BY THE 1800s, more notable historical events had transpired in Negros especially with the efforts of the Christian missionaries and cooperation of natives in bringing about social and technological changes. Other welcome events included the transfer of Negros Capital to Bacolod from Himamaylan in southern Negros and the faster development of more fertile farm lands in Negros.
Other related events included the opening of the World Trade with the appointment of the first British Vice Consul, Nicholas Loney in Iloilo which especially benefited the sugar industry and other agricultural activities in Negros.
The Spanish historian, Francisco Varona, notably pointed out the improvements in the use of sugar implements in Negros led by the Luzuriaga and Gaston families. However, a document in the national archives showed that it was Ives Germaine Gaston who installed the first “horno economico” in his Negros sugar hacienda in 1846. In 1872, more economical sugar production was produced with the water well which Fr. Fernando Cuenca first built in a dam benefiting sugar farms in haciendas located in various areas in Bacolod, Talisay, Silay, Bago and Bais. At this time also, the historic first shipment of Negros sugar was shipped to Melbourne in Australia 1859.
Similarly, more migrations to Negros were noted especially from Cebu, Bohol, Antique, Capiz and Iloilo. It was also the Ilongos who took the lead in opening up more sugar lands in the west coast of Negros. Notable families among others pioneered more developments in Negros including among others families such as the Locsins, Montelibanos, De la Ramas, Conlus, Aranetas, Lacsons, Tiongcos, Tinsays, Lopezes, Ledesmas, Jisons, Gamboas, Severinos, Hojillas, Hofileñas, Hernaez, Montinolas, Jalandonis, Hilados, Golezes, Javellanas, Yulos, Torreses, Regalados, Maravillas, Magalonas, Sajos, Cuaycongs, Asconas, Yusays and others. The Spanish families which migrated directly from Spain included among others, the Luzuriagas, Coscullueas, Colmenares, Tejidos, Perezes, Amonatigues and Friases. Another group of migrants included the families of the Pastors, Bonos, Saavedras, Arrietas, Gonzaleses, Diazes, Escobars, De la Viñas, and Kochs. Many of these migrants to Negros were originally active in the retail trade and other businesses in Iloilo. Other adventurous natives had also transferred to Negros from other areas where originally active as workers in various sugar farms. And some groups that migrated to Negros directly from Spain, were also avoiding the Carlist War in Spain in 1833. Another group with parents born in the Philippines also migrated to Negros during the mid-19th century searching for a better economic life.

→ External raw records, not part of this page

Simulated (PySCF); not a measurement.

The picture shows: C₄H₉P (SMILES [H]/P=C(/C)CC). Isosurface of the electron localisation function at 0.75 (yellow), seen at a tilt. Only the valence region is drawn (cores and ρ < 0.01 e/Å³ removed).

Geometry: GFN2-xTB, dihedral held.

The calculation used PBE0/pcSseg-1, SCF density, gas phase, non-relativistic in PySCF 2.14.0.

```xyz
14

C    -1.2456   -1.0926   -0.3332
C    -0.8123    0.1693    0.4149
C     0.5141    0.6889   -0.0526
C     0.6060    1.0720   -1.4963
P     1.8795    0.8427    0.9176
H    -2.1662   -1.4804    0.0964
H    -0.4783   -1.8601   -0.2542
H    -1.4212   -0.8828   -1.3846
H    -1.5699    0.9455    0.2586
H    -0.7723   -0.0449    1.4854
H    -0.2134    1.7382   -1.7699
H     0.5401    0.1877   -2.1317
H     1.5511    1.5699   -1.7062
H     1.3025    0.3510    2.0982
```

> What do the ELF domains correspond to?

Other foreign migrants who transferred to Negros in 1850s also contributed to the planting of new breeds of sugarcane as well as other improvements in the industry. The entry of more enterprising migrants from other areas stimulated the growth of many farm areas from barrios into towns and the appearance of more agricultural fields in southern and northern Negros areas. In 1734, Negros was made a military district by itself with a Corregidor assigned to collect tribute in addition to taking charge of other aspects of local government. Considering the lack of missionaries in the whole country, the few friars available only moved from place to place and faced the hazards of difficulties in various places. Some notable Provincial Government leaders included the more notable Governor Sarabia and Governor Beumont who particularly cooperated with representatives of foreign firms to improve the antiquated system of sugar production which introduced credit facilities, shipping lines, and marketing outlets. Gov. Sarabia, the first politico -- military governor in 1856, concentrated in road building, public structures and transport facilities for agricultural marketing.